The Suburbanization of America
Indianapolis
One element of suburbanization in the current culture is the elimination of local distinctions. All suburbs become indistinguishable from each other, though there may still be large scale differences according to which commercial interests have not yet "globalized" themselves. Particular contexts have come to have a sort of fetishistic significance: Los Angeles signifies a certain glossy sophistication, a certain kind of sandwich must be associated with Philidelphia, New York signifies one kind of pizza, Chicago another, one can't really get a good tan unless it comes from Malibu. Also, as signifiers are fetishized, they are also fantasized, reduced to some essential fantasy of themselves, such as "country estates" that have no dirt, don't stink of cow shit, aren't troubled by hailstorms, and don't need to be husbanded to preserve their productive capacity. This fantasy endangers the true agricultural estate, as it assumes that actual agricultural land requires no more husbanding than the fantastic one, and should be as clean and trouble free. What, afterall, does Applebees do to its steak to make them so tender, more tender than a top sirloin has any right to be? It is another example of fantasy replacing reality, enabled by our great and generous corporate conglomeration.
Michigan
I was looking forward to my first sight of Lake Michigan. I had thought to stay the night in Michigan City, but I could hardly find the city, let alone a decent cafe or a place to stay. I thought perhaps I could stay at a campground near the lake...there was one on the map, but it was closed until April. I thought about going to Chicago to one of the hostels there, but avoiding large cities is part of this journey for me, and they were mostly pretty expensive anyway ($30.00 a night). Drive north almost half the state, which is not so difficult as it may sound. Tried to find an open campground, without luck. Drive through a thunderstorm, wandered around in rural eastern Michigan, which has an almost criminal dearth of road signs. Finally gave up and hit a semi-major highway heading east and found a "roadside table" where I slept in the car for a few hours.
On the road again an hour before dawn, east and south to Newaygo, an old...what?...lumbering town, now cute tourist downtown in an area whose attraction is recreation (hunting, fishing). Coffee shop/espresso bar in a nice old brick building, whose morning populatioin seemed to be "local gals," who seemed to be mostly shop keepers.

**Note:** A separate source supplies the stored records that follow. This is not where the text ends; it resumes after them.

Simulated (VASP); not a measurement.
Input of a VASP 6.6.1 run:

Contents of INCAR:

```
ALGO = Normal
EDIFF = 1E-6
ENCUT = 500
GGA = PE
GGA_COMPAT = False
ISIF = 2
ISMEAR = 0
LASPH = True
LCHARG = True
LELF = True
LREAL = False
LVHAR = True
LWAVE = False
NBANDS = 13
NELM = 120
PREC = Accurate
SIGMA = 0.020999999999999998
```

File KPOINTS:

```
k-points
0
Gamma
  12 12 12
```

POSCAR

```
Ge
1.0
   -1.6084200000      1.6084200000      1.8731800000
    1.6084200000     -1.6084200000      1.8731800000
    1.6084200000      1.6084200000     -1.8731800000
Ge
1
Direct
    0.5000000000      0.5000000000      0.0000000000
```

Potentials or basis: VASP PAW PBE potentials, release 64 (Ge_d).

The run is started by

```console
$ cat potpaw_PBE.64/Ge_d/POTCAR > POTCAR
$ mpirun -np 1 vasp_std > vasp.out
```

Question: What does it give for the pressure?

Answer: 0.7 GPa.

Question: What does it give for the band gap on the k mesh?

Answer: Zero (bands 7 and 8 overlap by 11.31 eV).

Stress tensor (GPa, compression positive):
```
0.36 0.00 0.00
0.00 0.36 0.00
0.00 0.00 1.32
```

Along with irrurality, the gradual suburbanization of America is turning all zones of residence into a suburb of some urban center. This seems to happen differently depending on the state of occupaton of the surrounding countryside. In Michigan it takes the form of turning family farms into subdivisions. In areas that had minimal population, such as the San Francisco Bay area, large tracts of land that had little or no population, and little or no connection to the urban center, were purchased and turned, wholesale, into "towns," complete with "downtowns" (read shopping malls), police departments, and freeway offramps. Michigan must do with its old system of county roads, and former rural centers (like Columbiaville, where I'm staying), are turned into convenience stops (gas & Mc Donalds), while the farmland is divided, 100 acres at a time, into bedroom communities.
Lapeer
There is actually a fairly decent cafe in Lapeer, MI...at least, it has free wireless, which is, of course, one of my prime requirements. There seems to be no funk to be found in Lapeer. It is, I suppose, too much of a bedroom community, a suburb of Flint (25 miles) or Detroit (71 miles). My host tells me that Detroit is a wasteland, most of the money having moved out into the expanding metropolis, into Dearborn Heights, Livonia, Southfield, Royal Oak, Warren, Farmington Hills, Sterling Heights, the (mostly) usual roster of meaningless town names that are euphemisms for "suburbia."
Here's a song I thought up as I passed through the pastoral landscape slowly succumbing to the developer's knife. To the tune of "O Come, O Come, Emanuel":
O come, o come Peak Oil
and ransom captive farmland soil,
that mourns 'neath subdivision here,
until the price of gasoline comes dear.
Rejoice, rejoice, Peak Oil
shall come to thee, o farmland soil.